Aggregator, Restricting count for individual group

Post questions here relative to DataStage Enterprise/PX Edition for such areas as Parallel job design, Parallel datasets, BuildOps, Wrappers, etc.

Moderators: chulett, rschirm, roy

Munish
Participant
Posts: 89
Joined: Sun Nov 19, 2006 10:34 pm

Aggregator, Restricting count for individual group

Post by Munish »

Hi There,
I am using aggregator to do the sum of values.
The data set looks like
Account_Key, Service_Key, Period_Key, Called_Num,Charge_Amt

I am aggregating by Charge_Amt

For Account_Key, Service_Key, Period_Key group there are more than 10000 Called_Num.
and there are several Service_Key for Account_Key and Period_Key combination.

I want to restrict to top 100 for Account_Key, Service_Key, Period_Key group.

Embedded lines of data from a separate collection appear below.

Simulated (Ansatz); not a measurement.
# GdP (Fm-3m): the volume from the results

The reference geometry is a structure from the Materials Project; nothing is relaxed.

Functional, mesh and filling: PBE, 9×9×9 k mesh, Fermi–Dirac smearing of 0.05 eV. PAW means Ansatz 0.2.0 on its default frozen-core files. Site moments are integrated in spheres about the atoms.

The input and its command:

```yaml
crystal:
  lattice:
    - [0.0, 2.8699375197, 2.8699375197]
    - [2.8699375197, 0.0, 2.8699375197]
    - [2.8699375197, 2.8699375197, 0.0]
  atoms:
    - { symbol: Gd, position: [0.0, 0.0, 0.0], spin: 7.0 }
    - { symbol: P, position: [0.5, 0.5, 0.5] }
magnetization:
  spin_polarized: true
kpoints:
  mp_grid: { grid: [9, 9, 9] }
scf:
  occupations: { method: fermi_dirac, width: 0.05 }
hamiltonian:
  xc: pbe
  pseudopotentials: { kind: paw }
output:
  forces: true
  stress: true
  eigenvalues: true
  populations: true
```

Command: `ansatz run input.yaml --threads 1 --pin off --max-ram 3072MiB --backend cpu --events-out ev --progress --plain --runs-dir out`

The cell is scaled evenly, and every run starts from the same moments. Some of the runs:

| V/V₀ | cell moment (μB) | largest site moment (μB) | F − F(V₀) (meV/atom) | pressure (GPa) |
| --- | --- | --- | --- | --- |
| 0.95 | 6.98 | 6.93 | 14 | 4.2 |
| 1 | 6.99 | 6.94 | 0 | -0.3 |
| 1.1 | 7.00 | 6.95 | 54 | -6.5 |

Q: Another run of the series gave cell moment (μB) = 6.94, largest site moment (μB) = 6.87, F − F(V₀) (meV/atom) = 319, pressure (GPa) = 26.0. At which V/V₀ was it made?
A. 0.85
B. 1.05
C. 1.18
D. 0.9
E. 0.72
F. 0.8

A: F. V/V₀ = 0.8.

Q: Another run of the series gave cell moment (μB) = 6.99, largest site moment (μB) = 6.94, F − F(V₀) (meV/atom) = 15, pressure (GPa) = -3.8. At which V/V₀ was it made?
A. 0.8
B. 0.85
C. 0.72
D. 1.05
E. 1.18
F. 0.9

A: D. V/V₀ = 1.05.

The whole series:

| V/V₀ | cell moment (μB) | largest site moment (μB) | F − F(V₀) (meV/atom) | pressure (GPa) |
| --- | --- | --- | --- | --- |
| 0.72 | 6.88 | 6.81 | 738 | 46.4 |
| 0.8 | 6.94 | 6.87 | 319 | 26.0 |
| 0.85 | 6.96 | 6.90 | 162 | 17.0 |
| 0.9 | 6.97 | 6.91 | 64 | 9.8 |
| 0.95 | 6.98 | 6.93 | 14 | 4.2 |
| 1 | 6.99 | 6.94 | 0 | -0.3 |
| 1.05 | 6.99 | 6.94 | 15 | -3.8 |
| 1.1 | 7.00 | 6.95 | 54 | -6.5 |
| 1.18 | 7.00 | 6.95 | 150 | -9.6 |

What might be the best solution.

Thanks and regards,
Munish
MK
us1aslam1us
Charter Member
Charter Member
Posts: 822
Joined: Sat Sep 17, 2005 5:25 pm
Location: USA

Post by us1aslam1us »

Your statements are not clear but to my understanding you can sort in the ascending order on those keys and restrict them to 100 by giving a constraint in the transformer. But if you can pass some more information about what you are trying to achieve someone can help it.
I haven't failed, I've found 10,000 ways that don't work.
Thomas Alva Edison(1847-1931)
Munish
Participant
Posts: 89
Joined: Sun Nov 19, 2006 10:34 pm

Post by Munish »

Data before passing to AGGREGATOR
Acc_K Serv_K Period_K Called_N Amt
1 2 3 88888 10
1 2 3 88888 12
------so on-----------------------------
1 2 3 88889 2
1 2 3 88889 3
---------so on---------------------------
more than 10000 called_num for this group (1,2,3)

1 3 3 77777 10
1 3 3 77777 12
------so on-----------------------------
1 3 3 77779 2
1 3 3 77779 3
---------so on---------------------------
more than 10000 called_num for this group (1,3,3)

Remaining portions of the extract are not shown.